Live from Prairie Lights | Christopher Merrill & Christopher Bolin

Poets Christopher Merrill and Christopher Bolin will read from their new books of poetry. Christopher Merrill will read from On the Road to Lviv. Prismatic and polysemous, On the Road to Lviv invites us on an odyssey across Ukraine in the hour of war. "This chronicle/ Took shape the day the war began, which was/ My 65th birthday," writes legendary traveler, war correspondent, memoirist and poet Christopher Merrill. At once deeply personal yet rooted in history so recent you can almost see the smoke billowing from the ruins of Mariupol, the poem is equal parts chronicle, a document of war crimes, and a sober self-reflection in which the poem's speaker examines his own engagement with Ukraine as a "democratic-minded" Westerner "determined to develop/ Civil societies around the world." Not since Byron's Mazeppa has there been an English-language poem comparably engaged with Ukrainian history, appearing here en face with Nina Murray's masterly translation into Ukrainian. 
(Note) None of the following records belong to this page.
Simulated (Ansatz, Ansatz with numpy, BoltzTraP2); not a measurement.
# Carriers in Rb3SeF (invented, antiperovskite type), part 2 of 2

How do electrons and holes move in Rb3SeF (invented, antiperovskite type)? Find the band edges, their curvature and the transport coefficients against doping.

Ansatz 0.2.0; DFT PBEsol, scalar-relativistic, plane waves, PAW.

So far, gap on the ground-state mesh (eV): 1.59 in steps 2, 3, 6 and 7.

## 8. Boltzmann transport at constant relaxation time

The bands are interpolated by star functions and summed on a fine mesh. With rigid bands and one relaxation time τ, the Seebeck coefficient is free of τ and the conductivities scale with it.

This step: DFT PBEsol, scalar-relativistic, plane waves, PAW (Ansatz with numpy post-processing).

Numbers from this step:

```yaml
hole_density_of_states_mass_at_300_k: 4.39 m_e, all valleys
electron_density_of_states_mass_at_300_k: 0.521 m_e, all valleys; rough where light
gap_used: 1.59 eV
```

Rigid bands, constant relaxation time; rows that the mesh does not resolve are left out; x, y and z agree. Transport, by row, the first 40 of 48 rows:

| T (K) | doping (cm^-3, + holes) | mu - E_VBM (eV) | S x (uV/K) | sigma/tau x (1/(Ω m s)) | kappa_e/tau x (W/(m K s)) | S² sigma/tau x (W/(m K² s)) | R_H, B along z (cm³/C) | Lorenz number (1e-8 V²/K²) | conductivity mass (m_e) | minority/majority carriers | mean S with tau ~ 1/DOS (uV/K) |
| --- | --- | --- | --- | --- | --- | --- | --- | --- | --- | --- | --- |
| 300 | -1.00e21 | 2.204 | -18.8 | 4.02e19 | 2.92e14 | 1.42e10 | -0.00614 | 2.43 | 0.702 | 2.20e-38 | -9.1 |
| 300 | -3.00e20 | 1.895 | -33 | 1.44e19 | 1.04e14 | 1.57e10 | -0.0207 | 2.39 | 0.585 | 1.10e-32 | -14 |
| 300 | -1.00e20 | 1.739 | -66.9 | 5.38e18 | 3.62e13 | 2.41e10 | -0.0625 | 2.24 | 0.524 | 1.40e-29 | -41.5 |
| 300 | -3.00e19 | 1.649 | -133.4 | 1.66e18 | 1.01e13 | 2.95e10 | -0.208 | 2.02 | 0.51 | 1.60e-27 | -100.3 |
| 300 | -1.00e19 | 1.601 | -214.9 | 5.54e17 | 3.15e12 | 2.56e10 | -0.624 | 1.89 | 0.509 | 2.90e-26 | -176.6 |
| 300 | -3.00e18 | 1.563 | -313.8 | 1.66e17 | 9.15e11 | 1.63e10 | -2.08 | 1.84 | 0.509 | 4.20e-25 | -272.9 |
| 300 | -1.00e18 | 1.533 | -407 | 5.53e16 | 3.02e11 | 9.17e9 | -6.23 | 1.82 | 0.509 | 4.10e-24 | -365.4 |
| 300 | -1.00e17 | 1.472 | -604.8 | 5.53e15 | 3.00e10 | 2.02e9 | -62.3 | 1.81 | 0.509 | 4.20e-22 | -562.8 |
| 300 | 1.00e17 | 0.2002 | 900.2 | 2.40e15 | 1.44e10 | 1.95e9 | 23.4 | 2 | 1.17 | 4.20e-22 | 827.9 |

Christopher Merrill has published seven collections of poetry, including Watch Fire, for which he received the Lavan Younger Poets Award from the Academy of American Poets; many edited volumes and translations; and six books of nonfiction, among them, Only the Nails Remain: Scenes from the Balkan Wars, Things of the Hidden God: Journey to the Holy Mountain, The Tree of the Doves: Ceremony, Expedition, War, and Self- Portrait with Dogwood. His writings have been translated into nearly 40 languages; his journalism appears widely; his honors include a Chevalier des Arts et des Lettres from the French government, numerous translation awards, and fellowships from the John Simon Guggenheim Memorial and Ingram Merrill Foundations. As director of the International Writing Program at the University of Iowa since 2000, Merrill has conducted cultural diplomacy missions to more than 50 countries, and he served as a Senior Fulbright Specialist in Poland and Russia. He also served on the U.S. National Commission for UNESCO from 2011-2018, and in April 2012 President Barack Obama appointed him to the National Council on the Humanities.

Writers' Workshop Alum Christopher Bolin will read from Anthem Speed, published by Kuhl House Poets, University of Iowa Press. Anthem Speed affirms Christopher Bolin's emergence as a singular stylist in 21st century American poetry. This collection evokes the vividly mysterious remnants of a lost civilization. Its preoccupations are unnervingly familiar: war, injustice, brutalization of land, air, water, and species, technologies of terror and dehumanization. Simultaneously antique and space-age, Bolin tests the acoustics of operating rooms, battlefields, courtrooms, and mountainsides, and envisions—with animal acuity—a world imperiled and empowered by its leaders and myths. "What won't a 'saint with a shovel' unearth in these exquisite, disquieting, soul-trawling poems that variously mine, measure, tally, sample, body-scan, and heat-capture our bereaved universe? Anthem Speed drops us here in the ruins midsong, in wonder and sorrow, dappled 'in forensic light,' holding on to Bolin's dire music for dear life."--Robyn Schiff

Christopher Bolin’s previous collections include Ascension Theory (University of Iowa Press, 2013) and Form from Form (Iowa, 2018). Bolin teaches at the College of St. Benedict / St. John’s University, and lives in St. Joseph, Minnesota.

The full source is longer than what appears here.